WASHINGTON – After one of the deadliest months for coal mining in years, federal mine regulators last week began formally considering safety improvements to help miners survive underground fires and explosions. Among the proposals: mandatory caches of oxygen tanks and breathing masks inside every coal mine.
The idea may have struck some miners as familiar, because it was. A similar proposal was put forward by the same regulators six years ago, only to be scrapped by the Bush administration shortly after it took office. And the oxygen caches were not the only proposed safety improvement to be withdrawn.
In all, the Bush administration abandoned or delayed implementation of 18 proposed safety rules that were in the federal Mine Safety and Health Administration’s regulatory pipeline in early 2001, a review of agency records shows. At least two of the dropped proposals have now been resurrected in the aftermath of deadly accidents at the Sago and Alma mines in West Virginia.
In addition to the proposal to require caches of oxygen tanks, MSHA also is again considering expanding the number of mine rescue teams available to respond to disasters. The agency scrapped a similar proposal to beef up rescue teams in 2002, records show.
The cause of the two mine disasters has not been determined. But mine-safety experts have identified inadequate oxygen supplies and a slow rescue response as possible factors in the deaths of 12 miners in the Sago Mine explosion on Jan. 2. The Alma accident, which killed two miners, occurred when a coal conveyor belt caught fire. Four years earlier, in 2002, the Bush administration abandoned a proposal to explore ways to make the conveyor belts fire-resistant.
At the time, MSHA explained its decision by noting a decline in serious accidents caused by conveyor belts catching fire. “In the absence of a need for rulemaking, MSHA is withdrawing the proposed rule,” the agency said in a July 2002 document justifying the withdrawal.
The mine safety agency in the past has acknowledged dropping Clinton-era safety proposals to pursue its own regulatory agenda, but an agency spokesman said Monday that the commitment to safety has not diminished.
“MSHA’s aggressive enforcement actions have increased against mine operators during this administration,” agency spokesman Dirk Fillpot said, “and this strong enforcement has led to record-low coal fatalities in 2005. Building on this strong record, MSHA continues to pursue ways to improve the safety of mines.”
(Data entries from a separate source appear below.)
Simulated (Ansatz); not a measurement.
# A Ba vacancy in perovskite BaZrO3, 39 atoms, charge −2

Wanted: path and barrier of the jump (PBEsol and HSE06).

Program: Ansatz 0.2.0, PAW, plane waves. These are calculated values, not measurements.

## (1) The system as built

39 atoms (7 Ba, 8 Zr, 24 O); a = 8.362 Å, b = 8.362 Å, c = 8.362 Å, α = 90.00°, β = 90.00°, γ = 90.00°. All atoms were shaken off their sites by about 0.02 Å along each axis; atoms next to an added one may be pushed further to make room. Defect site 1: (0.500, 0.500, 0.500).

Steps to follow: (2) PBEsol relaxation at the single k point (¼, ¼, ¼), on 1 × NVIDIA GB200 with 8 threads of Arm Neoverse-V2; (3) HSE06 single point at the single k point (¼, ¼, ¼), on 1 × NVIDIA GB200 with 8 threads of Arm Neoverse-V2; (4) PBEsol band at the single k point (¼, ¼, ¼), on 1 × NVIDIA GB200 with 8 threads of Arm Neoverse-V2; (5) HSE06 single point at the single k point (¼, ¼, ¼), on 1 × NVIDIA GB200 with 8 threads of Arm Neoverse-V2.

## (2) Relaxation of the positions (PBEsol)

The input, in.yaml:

The agency’s decisions are drawing renewed scrutiny in the wake of the 14 coal-mining deaths.
The House Committee on Education and the Workforce’s Democratic staff, in a report set for release today, cites the scrapping of proposed safety rules as a hallmark of an agency that has openly advocated a more cooperative approach to enforcement under President Bush. The report documents substantial cuts in the agency’s workforce – including a 9 percent reduction in the number of coal-mining enforcement personnel – and sharp reductions in the number of criminal prosecutions and major fines.
MSHA “has rolled back proposed safety and health regulations, while implementing industry-favored changes,” a draft of the report states.
MSHA contends that the Bush administration has increased overall spending on mine safety in the past five years. While the number of MSHA jobs has declined, most of the cuts were in the administrative ranks, allowing the agency to put more of its resources in enforcement, officials said.